10 reasons why are some players apparently reluctant to come to Arsenal

By Tony Attwood

Obviously players, like all of us, get their information from a variety of sources, and when an offer of a transfer to Arsenal is on the table there is sure to be a lot of information bandied around.

But because of the rumour system that runs in England with multiple sites picking up, and quite often creating, stories about what this or that club is like, it is possible for players to get all sorts of impressions about playing for Arsenal, and indeed playing in England.

1: Racism

The events at Wembley and thereafter were recognised around the world, and it is a fact that rightly or wrongly England is seen in many countries as being a place where racism exists unchecked.  The attacks on black players after the international would seem to confirm that 

2: Failure of Arsenal

The fact that Arsenal continued to win the FA Cup during the Wenger reign is often set aside by English as they focus on the success of other clubs in winning the Premier League.  No one (apart from Untold) is writing about how Arsenal can challenge the clubs above them, and so the belief is that Arsenal have no hope of trophies – because that’s what the media says.

3: Inexperience and failure of manager

Mr Arteta belied this notion with his dramatic change in tactics in the first third of last season, having won the Cup the season before.  But none of the media will admit to this phenomenal change of tactics, and so he is reported by many to be inexperienced and having failed.  The implication is he won’t last – and a change of manager can mean further wholesale changes.

4: Regular changes of manager

Players are generally convinced to come to a club by the manager or by the manager’s team.  Besides the above we’ve had three managers in four years which doesn’t bode well.

5: Fans at matches

As Wikipedia says, “… the perception of Arsenal fans as being hard to please is an old one. Even at times of success antagonism was noted. Such was the experience of the title winning teams of 1953 and 1971. Not even the figure behind the legendary 1930s team successes was spared: Herbert Chapman complained of the activities of the “boo-boys” and title-winning George Graham was vociferously criticized over choice of players and tactical strategy.”

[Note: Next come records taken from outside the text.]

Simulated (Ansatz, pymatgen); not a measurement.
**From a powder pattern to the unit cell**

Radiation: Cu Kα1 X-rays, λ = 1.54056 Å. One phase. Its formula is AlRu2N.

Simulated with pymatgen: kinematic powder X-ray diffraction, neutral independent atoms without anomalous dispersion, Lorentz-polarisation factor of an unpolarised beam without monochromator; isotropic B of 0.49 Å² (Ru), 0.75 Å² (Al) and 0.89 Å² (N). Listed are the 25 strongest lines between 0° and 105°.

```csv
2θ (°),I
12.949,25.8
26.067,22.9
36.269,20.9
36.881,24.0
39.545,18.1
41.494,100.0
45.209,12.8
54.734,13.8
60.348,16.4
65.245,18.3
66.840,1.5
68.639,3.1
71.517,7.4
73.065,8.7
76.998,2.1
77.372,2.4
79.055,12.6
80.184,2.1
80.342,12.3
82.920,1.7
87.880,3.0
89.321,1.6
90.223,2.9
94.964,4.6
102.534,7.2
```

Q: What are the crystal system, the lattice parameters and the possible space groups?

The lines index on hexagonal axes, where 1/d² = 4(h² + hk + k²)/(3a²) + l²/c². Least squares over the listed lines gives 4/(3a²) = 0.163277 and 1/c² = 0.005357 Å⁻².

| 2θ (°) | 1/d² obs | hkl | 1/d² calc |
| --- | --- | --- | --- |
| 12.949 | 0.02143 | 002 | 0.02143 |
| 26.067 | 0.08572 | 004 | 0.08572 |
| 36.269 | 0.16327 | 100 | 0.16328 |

And that’s without even starting to consider the “Wenger out” campaign.

6:  Attitude of media

While journalists tend to be critical of all teams except Manchester City and Liverpool, they have been more vocal in their condemnation of Arsenal than most.  The refusal of the media to recognise the staggering turnaround in Arsenal’s fortunes in the last two thirds of the 2020/21 speaks volumes for their desire to propagate only bad news about Arsenal. And it is that news that potential signings read.

7: The intrusiveness and racism of media in England.

Many nations have a press that feels it has a right to intrude anywhere, but I think there is a growing feeling that the media in England is now behaving rather like that in a third world country.  All signs of decency and civility seem to have gone – and the clubs are doing nothing about it.

8: State of our rivals

Given that Manchester City are considered to be the team likely to win everything there is a view among some players (of all ages) that they are better off playing in Germany or Spain until Manchester City come knocking, rather than spoiling their chances by going to Arsenal or a similar team first.

9.   Violence

The level of violence in English football was seen to be a thing of the past – until the Euros, and it has not gone unnoticed that the organisation that was running the Euros this summer (the FA) is the organisation charged with overcoming the violence.  “Believe it when I see it” is the sort of attitude that appears to be around.

10.  Competitive League

The Premier League has been liked by many because it did not just have one or two clubs that could win it.  The sudden arrival of Leicester was an encouragement, and the fact that six clubs have won the league this century is a further good sign.  But take out the two clubs who have only won it once, and Arsenal not winning since 2004, and we are down to three title contenders.  Not quite as bad as France or Germany but similar to Spain.   The PL simply isn’t as competitive as it used to be.

Add in much higher tax rates and a most erratic and strange refereeing system unlike anything else in Europe and you can see why the country is losing a little of its charm.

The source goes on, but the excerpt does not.